Five Steps to Successful New Beginnings

I am currently fascinated, awed, captivated by the story of Ted Williams, a homeless man with a golden voice who, from all appearances, has a real chance at a New Beginning for his life in 2011.  His is an extreme story of multiple wrong choices and, most likely, failed efforts at change.  But somewhere on his journey, Ted rose above the unhappy circumstances in his life, set a new course and, now, two years sober, life has rewarded him with another chance to use his golden voice.

Here’s how I see it.  Sustainable personal or professional success rarely comes from making the right choices all the time.  From my experience, we must feel the pain of the consequences of wrong choices in order to willingly (or even begrudgingly) make new ones.  For some people it takes longer to get the message.  We don’t like giving up our indulgences, our paradigms, our need to be “right”.

Let me summarize my own five steps for successful new beginnings:

1.  Acknowledge your achievements, big and small.  List them.  If you are like me, you will start with the big ones.  Keep working at it.  All the way down to the ones that make you smile and warm your heart.  They are there.

2.  Acknowledge where you have missed the mark.  Take responsibility for your part in whatever didn’t meet your expectations.  Not just in performance tasks or financial reward, but in relationships damaged or lost.  Wrong choices.  Words miss-spoken.  Incompletions.

3.  Clean up whatever is still “hanging out”, draining your spirit, your self worth, your aliveness.  Ask for and offer forgiveness where appropriate, first from yourself, then from others.  Resentments and regrets are the #1 killer of creativity and sustainable personal success.

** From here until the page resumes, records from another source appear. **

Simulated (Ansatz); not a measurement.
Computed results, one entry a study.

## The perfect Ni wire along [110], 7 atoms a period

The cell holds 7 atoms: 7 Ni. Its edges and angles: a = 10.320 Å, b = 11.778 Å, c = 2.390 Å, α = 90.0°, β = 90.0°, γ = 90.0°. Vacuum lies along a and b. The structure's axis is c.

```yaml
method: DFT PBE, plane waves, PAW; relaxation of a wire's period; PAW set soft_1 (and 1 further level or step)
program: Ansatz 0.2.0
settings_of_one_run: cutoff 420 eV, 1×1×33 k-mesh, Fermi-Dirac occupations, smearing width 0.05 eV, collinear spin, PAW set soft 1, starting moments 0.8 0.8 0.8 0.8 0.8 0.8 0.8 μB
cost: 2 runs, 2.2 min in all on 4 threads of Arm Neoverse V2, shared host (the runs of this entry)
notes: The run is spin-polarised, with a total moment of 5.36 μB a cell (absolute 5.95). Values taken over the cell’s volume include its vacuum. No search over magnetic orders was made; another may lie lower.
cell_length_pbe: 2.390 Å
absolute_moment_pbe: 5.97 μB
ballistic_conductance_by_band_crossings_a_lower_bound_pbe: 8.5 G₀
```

4.  List what you have learned about yourself from these experiences and re-look at the horizon of your future.  Do you need to change or modify the previous course you have been on?  What, if any, new strategies or actions have you discovered that will help you get to the results you want for yourself in the coming year?

5.  List the top 3-5 key results you want and visualize them completed.

Now, as Paul Harvey would say, implementation is “the rest of the story”.

Get yourself a good coach, support partner or group who can help you strategize and stay accountable for the results you say you want.